Following a prepared statement by member Priscilla McCoy, the Thomaston Community Relations Committee voted 3-1 Monday to recommend that the city relocate its governmental offices out of the building bearing Confederate General Robert Edward Lee’s name.
During her statement, McCoy made comparisons to the Jewish Holocaust and the Jan. 6 incident in Washington, D.C. She said the issue was not one of race but of “wrong or right,” adding that the current facility “honors and glorifies” a man who “fought… to preserve slavery.”
McCoy also was critical of Republican members of the Georgia Legislature and Gov. Brian Kemp.
“Some say it will cost too much to relocate. I believe this would be a short-term investment for a long-term benefit,” McCoy stated. “African-Americans make financial investments in this city and county every day… I don’t think that we should use our revenue to maintain businesses glorifying a slave owner and insurrectionist. This is wrong, period.”
Pastor Greg Smith seconded McCoy’s motion for relocation, but emphasized that the committee should remain open to other recommendations.
“I want to thank Ms. McCoy for her passionate speech. I can tell a lot of thought went into that,” Smith said. “I whole-heartedly agree with everything that you said. I won’t say that would be my only recommendation, but that would be one of the recommendations I would make.”
Chairman Rev. James McGill voted in favor of the recommendation, and committee member Sheila Hall cast the lone vote against sending the suggestion to city council.
Following are portions of McCoy’s prepared comments:
“After considerable self-reflection and introspection, I’ve decided to recommend that the city relocate. This is not a black or white issue, this is a wrong or right issue for me. If the city has another property or building, I recommend renovating it.
“I don’t believe it is morally right or just to continue operating in this facility that honors and glorifies R.E. Lee and the Confederacy that fought to keep human beings as slaves, fought to overthrow our government in order to preserve slavery.
“The Georgia Republican-controlled legislature and Gov. Brian Kemp… cemented those beliefs when they passed and Kemp signed legislation into law handcuffing local governments from doing that which is right, moral, and just.
“Some have talked about contextualization. I thought about this long and hard, and came to a decision that it would not work for this building. The name is still honoring and glorifying wrong. We would be saying that we agree with R.E. Lee trying to overthrow the government to preserve slavery… How could we possibly contextualize this?

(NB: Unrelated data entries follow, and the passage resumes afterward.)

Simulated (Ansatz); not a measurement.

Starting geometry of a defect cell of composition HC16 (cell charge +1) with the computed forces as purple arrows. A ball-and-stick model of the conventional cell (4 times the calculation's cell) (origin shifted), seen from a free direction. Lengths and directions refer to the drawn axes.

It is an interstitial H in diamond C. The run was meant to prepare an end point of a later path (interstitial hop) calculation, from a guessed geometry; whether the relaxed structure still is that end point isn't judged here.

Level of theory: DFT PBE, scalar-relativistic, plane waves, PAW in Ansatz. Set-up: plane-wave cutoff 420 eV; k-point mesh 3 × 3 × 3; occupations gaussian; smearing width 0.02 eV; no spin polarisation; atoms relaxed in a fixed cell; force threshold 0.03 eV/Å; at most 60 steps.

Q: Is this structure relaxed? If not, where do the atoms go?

“How would Jewish people feel doing business in a building with Adolph Hitler’s name in big, bold letters on the outside and an auditorium inside, honoring Hitler and others who put them in interment camps and slaughtered their ancestors, thus glorifying and honoring the Holocaust? Should the city council be remembered for this?
“I know that not all committee members feel the same way. Some want it to remain as is and see nothing wrong with honoring slave owners who fought against our country to preserve the South’s ‘way of life.’
“This city will be celebrated honoring Juneteenth next year. How are you going to honor freed slaves and honor the slave owner and insurrectionist? That would be like honoring those individuals on Jan. 6, 2021 who fought to overthrow our democracy in order to preserve a lie.
“I’m sorry, but I cannot do it. It would be your decision, city council, to accept or reject the recommendation. What will you stand for in this moment? Right or wrong? There is no in between.”
The recommendation will be forwarded to the city council, which meets at 7 p.m. Tuesday, July 20.